The Death of a Daughter

Insights

Maneesha writes on the importance of being at peace with our parents.

Having spent four years in the UK, in 1974 I bought a ticket back to Australia – and to my parents, who were eagerly anticipating my return. I never made it back.

I stopped for what was to be a cursory visit to a friend’s spiritual master (now known as Osho) in Pune, India. Unexpectedly and completely blown away by the first meeting with him, I tossed my ticket and stayed on…and on and on. The following year my parents briefly visited me at the Osho Meditation Resort; a year later my father left his body. He was the first person to love me unconditionally, and I was left both bereft and full of immense gratitude – feelings that persist to this day.

Over the ensuing 15 years I wrote regularly to my mother. Ours had not always been an easy relationship, but I took to heart Osho’s emphasizing the importance of staying connected to one’s parents. He also quotes the Russian mystic, Gurdjieff Gurdjieff, as saying, ‘Unless you are in good communion with your parents, you have missed your life.’ “If some anger persists between you and your parents, you will never feel at ease,” Osho goes on to say.

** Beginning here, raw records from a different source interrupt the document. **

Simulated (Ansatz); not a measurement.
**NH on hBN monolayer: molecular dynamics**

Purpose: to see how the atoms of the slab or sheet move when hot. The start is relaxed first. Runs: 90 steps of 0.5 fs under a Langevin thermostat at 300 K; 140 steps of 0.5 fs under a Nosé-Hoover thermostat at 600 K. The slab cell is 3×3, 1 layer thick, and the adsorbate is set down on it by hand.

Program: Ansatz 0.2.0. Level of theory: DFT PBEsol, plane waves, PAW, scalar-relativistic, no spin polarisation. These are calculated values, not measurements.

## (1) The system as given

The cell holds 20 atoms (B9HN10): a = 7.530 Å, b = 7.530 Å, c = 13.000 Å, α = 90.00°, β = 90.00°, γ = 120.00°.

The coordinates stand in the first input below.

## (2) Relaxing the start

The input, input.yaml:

“Wherever you are, you will feel a little guilty. You will never be able to forget it and forgive it. Parents are not just a social relationship. It is out of them that you have come. You are part of them, a branch of their tree. You are still rooted in them.

“When parents die something very deep-rooted dies within you. When parents die, for the first time you feel alone, uprooted. So while they are alive, everything that can be done should be done, so that an understanding can arise and you can communicate with them and they can communicate with you. Then things settle and the accounts are closed. Then when they leave the world – they will leave someday – you will not feel guilty, you will not repent; you will know that things have settled. They have been happy with you; you have been happy with them.

“The love relationship starts with the parents and it also ends with them. It comes to a full circle. If somewhere the circle is broken, your whole being will remain uneasy. One feels tremendously happy when one can communicate with one’s own parents. That is the most difficult thing in the world to do because the gap is so big. The parents never think that you are grown up so they never directly communicate with you. They never take account of your freedom and your spirit, your being… no respect. They take it for granted that you have listened to them.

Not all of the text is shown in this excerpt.